Can savers get better returns through lending?

Peer-to-peer lending cuts out the middleman, allowing investors to lend directly to real people, setting the time and interest rate for repayment. Many of the lenders are unsatisfied savers, who can get better returns by lending.

But higher interest rates come with a risk: the lending websites are not yet regulated by the Financial Services Authority and there's no money-back guarantee.

Zopa (short for 'zone of possible agreement') was the first peer-to-peer lender on the scene. Since it was set up in 2005, £100 million has been lent in the UK. Around 30 similar companies have since sprung up globally.

A growing market?

In June, YES-Secure launched, with an almost identical model but focussing more on the social side of lending. Both sites work similarly. Borrowers are credit checked through the sites' own criteria and then again by credit expert Experian.

Scored depending on their rating, A* members are the safest, with interest rates lowest for borrowers in this category.

There is no minimum loan amount and when one is offered, it is split between multiple borrowers to diversify the potential risk of payment default. However, borrowers can repay loans early, thus reducing the amount of interest lenders stand to receive.

At Zopa, loans are set at a fixed rate and rates range from 8.2% to 11.9%, depending on a borrower's credit score. The average rate after fees and bad debt is 8.3%, but if lenders are willing to take on riskier borrowers, they can potentially earn more.

With YES-Secure, average interest rates range from 8.4% for A* to 20% for E-rated borrowers.

Lenders are also credit checked and, once verified, they post the amount they are willing to loan on the website and the category of people they want to lend to.

Potential lenders then bid to lend to would-be borrowers and the borrower can choose to accept or decline each rate offered, in an eBay-style auction bid.

YES-Secure's founder, Dr Chandra Patni, says the company goes a step further than Zopa, by incorporating social networking into the process.

His site has a wider range of borrower categories, which, Patni says, provide a better opportunity for investors to set higher interest rates and make money.

Members build up social connections by recommending friends and colleagues to 'connect' with online.

For each contact added, a score is given depending on credit history. The more connections with a good credit score made, the higher the personal reliability score.

Of course, there are fees involved. Zopa lenders pay an annual fee of 1% on the money they loan, and borrowers pay a fixed fee of £124.50, added onto the value of their loan. YES-Secure lender fees are 0.96%, while borrowers pay £80 per loan.

Risk is inherent in this form of lending, because borrowers may not repay on time, or in full. But, average default rates are low: Zopa's is 0.7% and YES-Secure's is currently 0%.

However, if a lender was to lose their money, there is no access to the Financial Services Compensation Scheme.

That said, both companies take the same action as the major banks if the worst happens – a separate debt agency chases the loan and county court judgements (CCJs) can be issued.

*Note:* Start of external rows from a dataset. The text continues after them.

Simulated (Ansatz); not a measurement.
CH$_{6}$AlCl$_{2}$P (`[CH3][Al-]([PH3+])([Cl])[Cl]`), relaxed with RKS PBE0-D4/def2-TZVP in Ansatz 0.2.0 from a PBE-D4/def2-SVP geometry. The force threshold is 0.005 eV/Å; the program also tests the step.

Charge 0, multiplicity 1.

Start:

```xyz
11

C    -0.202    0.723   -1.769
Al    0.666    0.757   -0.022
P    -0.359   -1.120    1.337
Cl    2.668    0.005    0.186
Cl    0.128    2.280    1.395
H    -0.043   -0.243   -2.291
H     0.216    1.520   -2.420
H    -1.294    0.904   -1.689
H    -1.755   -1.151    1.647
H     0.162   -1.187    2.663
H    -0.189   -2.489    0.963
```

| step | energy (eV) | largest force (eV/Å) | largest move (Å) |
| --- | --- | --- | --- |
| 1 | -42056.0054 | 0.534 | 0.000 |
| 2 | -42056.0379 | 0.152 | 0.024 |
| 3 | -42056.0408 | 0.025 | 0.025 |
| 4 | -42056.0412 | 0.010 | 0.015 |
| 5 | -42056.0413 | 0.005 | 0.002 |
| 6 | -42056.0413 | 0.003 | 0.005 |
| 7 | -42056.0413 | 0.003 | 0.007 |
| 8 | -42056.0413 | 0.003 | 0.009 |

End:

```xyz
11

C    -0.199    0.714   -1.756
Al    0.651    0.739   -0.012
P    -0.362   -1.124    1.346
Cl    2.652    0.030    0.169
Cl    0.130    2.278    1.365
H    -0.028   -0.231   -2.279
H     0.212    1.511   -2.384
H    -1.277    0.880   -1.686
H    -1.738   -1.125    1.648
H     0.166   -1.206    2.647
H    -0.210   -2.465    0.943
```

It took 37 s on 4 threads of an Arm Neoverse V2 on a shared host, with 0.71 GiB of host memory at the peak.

Giles Andrews, co-founder and chief executive of Zopa, believes that the £100 million Zopa has lent is significant enough to warrant regulation. He is keen to push for more consumer protection as the market grows.

While Patni admits that peer-to-peer lending is no real threat to the banks – as it is still very niché – he says the concept remains attractive because lenders' higher interest rates are beating inflation.

And, he says, peer-to-peer lending could expand in the future to products such as mortgages.

Funding Circle

Funding Circle is another type of peer-to-peer lending. Set up in August, it specialises in loans to small businesses, rather than individuals.

Co-founder Andrew Mullinger explains that – as with Zopa and YES-Secure – risk is diversified because money is lent to a number of businesses, which must have been established for a minimum of two years and be UK-based.

They also need at least two years' filed accounts/proof of active trading and no outstanding CCJs of more than £250.

The main benefit of Funding Circle over Zopa and YES-Secure is its secondary market. At any point in the process, if a lender wants their money back, they can re-auction the loan.

Currently there are no fees for borrowers or lenders, but these will be introduced next year – including a completion fee of 2% of the loan amount, payable on acceptance.

Mullinger reassuringly points out that if borrowing companies cease trading, lenders are protected. They are covered by a loan service company that repays outstanding loans.

As the market develops, further specialised peer-to-peer lenders are likely to emerge. Andrews says Zopa welcomes competition, as it should help to 'normalise' peer-to-peer lending.

But Andy Deeks, managing consultant at Navigant Consulting, argues it will only attract a certain type of investor.

"It will always remain niché because most people will prefer to rely on high street banks. Most investors will only put a small amount in and it will appeal to people who might want to go against the grain and look for non-traditional investment methods."

He believes that while returns look attractive now, when the economic situation improves more people will return to traditional investing.

Dennis Hall, independent financial adviser at Yellowtail Financial Planning, sees Zopa and YES-Secure as an addition, rather than an alternative, to the banks.

He also warns that returns need to be high to justify time spent building a lending portfolio on one of these sites.

Peer-to-peer lending is undoubtedly attractive for income seekers looking for better returns. As lenders can set their own rates, they could earn anything up to 20% (with an E-graded borrower on YES-Secure) for the riskiest loan.

But pushing for high rates will diminish the number of borrowers and may result in riskier lending and defaults.

While the sites are an innovative way to make money, the lack of regulation and added risks mean that consumers should proceed with caution.